Wednesday 10 May 2017

Editor quits amid outrage after call for ‘Appropriation Prize’ in writers’ magazine | Toronto Star

Editor quits amid outrage after call for ‘Appropriation Prize’ in writers’ magazine | Toronto Star:

allthecanadianpolitics:

Writer and editor Hal Niedzviecki has resigned as editor of Write, the Writers’ Union of Canada magazine, after outrage sparked by an opinion piece titled “Winning the Appropriation Prize” he wrote in an issue devoted to Indigenous writing.

In it, he states that “I don’t believe in cultural appropriation. In my opinion, anyone, anywhere, should be encouraged to imagine other peoples, other cultures, other identities.”

He notes that most Canadian literature is written by people who are “white and middle-class” and exhorts them to look outside of their own community and write about “what you don’t know” in an effort to “explore the lives of people who aren’t like you.”

“Set your sights on the big goal: Win the Appropriation Prize,” he notes in the piece which appears under the label “Writer’s Prompt.”

Niedzviecki, who is also the founder and editor of Broken Pencil magazine, went on to reference the Indigenous writers whose work fills this issue of the magazine: “Indigenous writers, buffeted by history and circumstance, so often must write from what they don’t know … They are on the vanguard, taking risks, bravely forging ahead into the unknown.”

As writers began receiving the issue on Tuesday, outrage on social media was fast and furious.

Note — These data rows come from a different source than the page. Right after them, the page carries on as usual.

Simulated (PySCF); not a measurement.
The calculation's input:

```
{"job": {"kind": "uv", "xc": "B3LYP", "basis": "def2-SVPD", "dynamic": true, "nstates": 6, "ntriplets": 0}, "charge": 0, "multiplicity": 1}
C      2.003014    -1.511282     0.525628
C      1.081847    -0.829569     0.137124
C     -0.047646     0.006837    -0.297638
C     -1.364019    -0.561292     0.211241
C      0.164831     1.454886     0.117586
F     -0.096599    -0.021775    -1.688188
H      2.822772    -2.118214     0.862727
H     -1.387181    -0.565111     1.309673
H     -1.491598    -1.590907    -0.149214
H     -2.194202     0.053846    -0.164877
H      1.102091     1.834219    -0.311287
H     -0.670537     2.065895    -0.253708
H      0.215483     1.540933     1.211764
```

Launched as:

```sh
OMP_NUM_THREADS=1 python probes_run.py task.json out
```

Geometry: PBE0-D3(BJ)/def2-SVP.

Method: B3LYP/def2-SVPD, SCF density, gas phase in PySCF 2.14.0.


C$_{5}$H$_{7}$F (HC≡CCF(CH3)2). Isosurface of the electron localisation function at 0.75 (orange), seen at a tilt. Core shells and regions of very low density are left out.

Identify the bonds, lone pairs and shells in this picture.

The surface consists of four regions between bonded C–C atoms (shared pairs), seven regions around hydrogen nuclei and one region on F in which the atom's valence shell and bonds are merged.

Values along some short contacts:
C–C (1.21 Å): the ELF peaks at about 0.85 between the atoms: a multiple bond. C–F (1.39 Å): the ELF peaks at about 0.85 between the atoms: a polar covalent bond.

“I am seriously disgusted that someone would use the Indigenous issue of Write as a jump point for a case for cultural appropriation on the backs, words, and reputations of the Indigenous writers featured in it. It’s not enough that we are finding our voices, reclaiming our ability to tell stories, and having to heal to tell these stories. But people want to tell them for us,” Helen Knott, a contributor to the issue, wrote on Facebook.

Board member Nikki Reimer posted on Twitter a link to a statement in which she resigns from the board of the Writers’ Union. She calls the column “clueless and thoughtless” and saying it “marks Write magazine as a space that is not safe for indigenous and racialized writers.”

She goes on to say that, “Canada is ‘exhaustingly white and middle class’ not because white writers are afraid to write stories they don’t ‘know,’ but because white writers don’t get out of the way and make space for the multitude of stories to be told by those who aren’t white and middle class.”

Writer Jennifer Love Grove pointed out on Facebook what she saw as the inherent contradiction in Niedzviecki’s statement piece. “Hal N. writes in Write magazine that canlit is too white and middle-class, and the solution is that white, middle class writers should appropriate marginalized cultures more?”

Poet and editor Stuart Ross posted on Facebook an email he sent to the Writers’ Union which contains nods to recent controversies over voice appropriation and efforts to create a publishing and media environment that better reflect the cultural makeup of our society. “At this moment in the cultural, social, artistic and political evolution of Canada, and the first, reluctant opening up of spaces for voices previously oppressed or silenced, Hal is doing the writers of Canada a great disservice,” he wrote.

The Writers’ Union quickly stepped in, apologizing “unequivocally” and noting Wednesday that “the editor of Write magazine has resigned from his position.”

The statement added that the Writers’ Union was contacting each of the contributors to that issue of the magazine individually and promised to “offer the magazine itself as a space to examine the pain this article has caused, and to take this conversation forward with honesty and respect.”

Niedzviecki did not immediately return requests for comment.